The chairman of the British Olympics Association Lord Moynihan has defended the allocation of press passes for next year’s games despite admitting that its guidelines made no mention whatsoever of the local press.
Only a handful of regional papers have received passes for the games, including just one weekly title in London and four press passes for newspapers in Scotland. Some 410 press passes have been granted for print media to cover the 2012 Games, not including broadcasters or Press Association.
The issue has now been taken up by Lib Dem Peer Baroness Dee Doocey, who told Press Gazette that it was ‘totally wrong that London’s local newspapers have been carved out from receiving media passes to the 2012 Games”.
In a letter to Doocey seen by Press Gazette, Moynihan revealed that the International Olympic Committee guidelines on press passes ‘make no mention of regional or local press”. Instead, they state that allocations must go according to the following “hierarchy and priorities”:
- National agency
- National sports agencies
- General daily newspapers
- Sports dailies
- Single sport or multi-sport specialist magazines, sports internet sites
- General information magazines and internet sites.
Moynihan conceded that ‘many local and regional papers are disappointed with specific allocations”, before adding: ‘However we are heavily restricted by the IOC and have sought, through a lengthy process, to be fair to the press around the venues, to London papers and to a wide distribution of print journalists through the United Kingdom.”
He also insisted that the BOA had now recognised the ‘unprecedented interest and demand’from the UK press and was continuing to lobby the IOC for more passes, but claimed the BOA allocation was the largest of any national committee and was more than double the number of press passes received by the Chinese National Olympic Committee for the 2008 Beijing Games.
Moynihan also claimed that 90 per cent of media passes for the sailing events in Dorset had been were awarded to local, regional and sports-specific press, and 100 per cent of passes for photographers.
To ensure the allocation process was ‘transparent, fair and professionally undertaken’the BOA established a 14-strong Media Accreditation Committee (MAC), with one representative from the regional press: the editorial director of Trinity Mirror‘s regional newspaper division Neil Benson.

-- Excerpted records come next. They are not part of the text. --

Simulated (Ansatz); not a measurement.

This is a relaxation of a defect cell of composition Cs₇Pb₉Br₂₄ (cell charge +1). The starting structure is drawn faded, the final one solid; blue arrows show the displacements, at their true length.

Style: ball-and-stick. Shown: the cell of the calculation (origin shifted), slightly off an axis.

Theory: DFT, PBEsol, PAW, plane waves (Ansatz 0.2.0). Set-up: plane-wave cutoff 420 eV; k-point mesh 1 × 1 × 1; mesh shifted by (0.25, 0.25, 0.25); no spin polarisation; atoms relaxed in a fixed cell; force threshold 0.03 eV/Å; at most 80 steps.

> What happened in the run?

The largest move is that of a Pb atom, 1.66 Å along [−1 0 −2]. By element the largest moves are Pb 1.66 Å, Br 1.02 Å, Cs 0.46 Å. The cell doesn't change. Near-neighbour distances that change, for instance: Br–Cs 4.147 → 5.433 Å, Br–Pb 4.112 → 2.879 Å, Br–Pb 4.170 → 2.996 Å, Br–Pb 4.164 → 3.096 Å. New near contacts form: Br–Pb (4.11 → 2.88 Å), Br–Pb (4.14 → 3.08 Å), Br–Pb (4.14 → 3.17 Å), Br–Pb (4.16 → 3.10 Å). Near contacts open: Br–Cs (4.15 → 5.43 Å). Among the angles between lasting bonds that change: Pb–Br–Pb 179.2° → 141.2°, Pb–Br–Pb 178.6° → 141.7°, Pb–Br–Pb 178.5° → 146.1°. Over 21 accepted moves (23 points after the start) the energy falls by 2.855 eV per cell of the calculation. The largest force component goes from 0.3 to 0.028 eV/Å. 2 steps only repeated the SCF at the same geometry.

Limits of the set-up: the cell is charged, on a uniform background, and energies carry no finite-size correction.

Doocey, who is the Lib Dem’s London Assembly Olympic spokesperson, was critical of the allocation process and believes there are ‘specific issues and perspectives to the 2012 Games which only local newspapers can do justice to”.
She said: ‘No one is suggesting dozens of passes are given to London’s local newspapers, but the provision of just a few passes would ensure most of London’s local newspaper groups were covered.
“Ultimately Londoners are missing out because of the refusal by the IOC to recognise the special dimension that local newspapers can bring to the reporting of the 2012 Games.”